Consider the integral operator $T : C([0,1])\to C([0,1])$ given by
$$Tf(t)=\int_0^1 K(t,\tau)f(\tau)d\tau.$$
I'm solving one exercise which is to show this operator is bounded. The exercise is from a mathematical physics course.
Also, I want to show this without any results from Lebesgue integration. So I'm disconsidering here theorems like the dominated convergence theorem.
My first idea was to consider the supremum norm. Indeed if we were considering it we would have:
$$\left|\int_0^1 K(t,\tau)f(\tau)d\tau\right|\leq \|K(t,\cdot)f\|_{\infty}$$
Now, $f$ is continuous and $[0,1]$ is compact so that $f$ has a maximum. But we have that $t$ dependence on $K$.
Also, although the exercise doesn't say anything about the norm or $K$, I believe the norm being considered here is the one which comes from the usual inner product $\langle, \rangle$ given by
$$\langle f,g\rangle = \int_0^1 f(t)g(t)dt.$$
I've been thinking about this for some time now and I didn't get any further. How can I show this operator is bounded?
Best Answer
Dominated convergence and related theorems don't apply here anyway.

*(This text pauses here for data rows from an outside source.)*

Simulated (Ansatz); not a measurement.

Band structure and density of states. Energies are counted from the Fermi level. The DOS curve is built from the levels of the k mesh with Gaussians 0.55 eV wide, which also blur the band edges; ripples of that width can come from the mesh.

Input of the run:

The norm here is almost certainly the supremum norm since this is the norm that makes $C([0,1])$ a complete space. Also, you'll need to to know something about $K$ in order to do this. For example, if $K$ is continuous the following argument works: what you need to do is find a $C > 0$ so that $$\| Tf \|_\infty \le C \| f \|_\infty$$ for all $f \in C([0,1])$ where $\| f \|_\infty = \sup_{t \in [0,1]} \lvert f(t) \rvert$. If $K$ is continuous on $[0,1] \times [0,1]$, then by compactness, $K$ is bounded; say $\lvert K(t,\tau) \rvert \le M$ for all $(t,\tau) \in [0,1]\times [0,1]$. Then we see that for any $f \in C([0,1])$, $t \in [0,1]$, \begin{align*} \lvert Tf(t) \rvert &= \left \lvert \int_0^1 K(t,\tau) f(\tau) d\tau \right \rvert \\ &\le \int^1_0 \lvert K(t,\tau) \rvert \lvert f(\tau) \rvert d\tau \\ &\le \left(\int^1_0 \lvert K(t,\tau) \rvert d\tau \right) \| f\|_\infty \\ & \le \left(\int^1_0 M \, d\tau \right)\| f\|_\infty \le M \|f\|_\infty. \end{align*} Since this holds for all $t \in [0,1]$, we can pass to the supremum to see $$\| Tf \|_\infty \le M \|f \|_\infty$$ showing that $T$ is bounded.